Talapas Essentials: The Structure of Talapas

RACS

The Talapas (from Chinook for coyote) cluster is managed by Research Advanced Computing Services or RACS. RACS administers the hardware, software, PIRGS, and other key services for Talapas. Troubleshooting Talapas? Need to request software for your team? The best way to reach RACS is through their customer portal.

RACS Resources:

A University Supercomputer

Talapas enables programming tasks that could not be computed without more CPU cores, GPU cores, or memory than are available on consumer hardware. It also accelerates research at UO by offloading repetitive, highly parallel computational jobs from researchers’ devices, allowing scientists to focus on more important tasks.

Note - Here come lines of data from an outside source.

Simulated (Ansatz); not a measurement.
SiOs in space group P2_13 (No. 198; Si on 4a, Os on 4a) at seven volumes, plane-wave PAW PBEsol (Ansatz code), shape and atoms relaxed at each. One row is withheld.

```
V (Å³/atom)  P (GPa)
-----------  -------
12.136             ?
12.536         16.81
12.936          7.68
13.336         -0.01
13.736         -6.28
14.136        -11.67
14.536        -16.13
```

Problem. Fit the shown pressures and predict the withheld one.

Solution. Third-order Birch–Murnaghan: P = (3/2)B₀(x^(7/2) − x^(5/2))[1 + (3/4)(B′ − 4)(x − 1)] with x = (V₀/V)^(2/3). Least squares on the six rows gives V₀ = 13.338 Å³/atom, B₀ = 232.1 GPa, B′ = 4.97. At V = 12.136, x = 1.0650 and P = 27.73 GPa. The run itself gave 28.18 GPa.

Talapas is a heterogenous cluster consisting of hundreds of individual computers called nodes. It is made up of login nodes, compute nodes, and private “condo” nodes. These nodes are much more powerful than a personal computer! Each compute node can have up to 128 CPU cores. Some specialized nodes for large memory jobs have up to 4TB of RAM.

talapas-hierarchy

Talapas is a living, growing computational ecosystem. New software is added upon request, CPU and GPU hardware is periodically upgraded, and new computing nodes are added as research groups buy special nodes for their needs.

Getting to Talapas: Login Nodes

The four login nodes are shared by hundreds of Talapas users simultaneously. The login nodes share the same filesystem, but having multiple login nodes adds redundancy and fewer points of failure to the Talapas ecosystem. They are intended for loading data, transferring large datasets from the internet or the cloud to the Talapas filesystem, preparing software environments, and connecting to IDEs.Unlike other nodes in the cluster, login nodes are open to connections from the broader internet.

The CPU cores and memory on login nodes are not for doing computational work.

There’s a detailed tutorial for connecting to login nodes here.

What is login.talapas.uoregon.edu?

Talapas has a load balancer at login.talapas.uoregon.edu that distributes users as evenly as possible among the four entry or “login” nodes.

If you connect to login.talapas.uoregon.edu through your terminal, you will be routed to one of the four login nodes – login1, login2, login3, or login4 – based on how many people are currently connected to each node.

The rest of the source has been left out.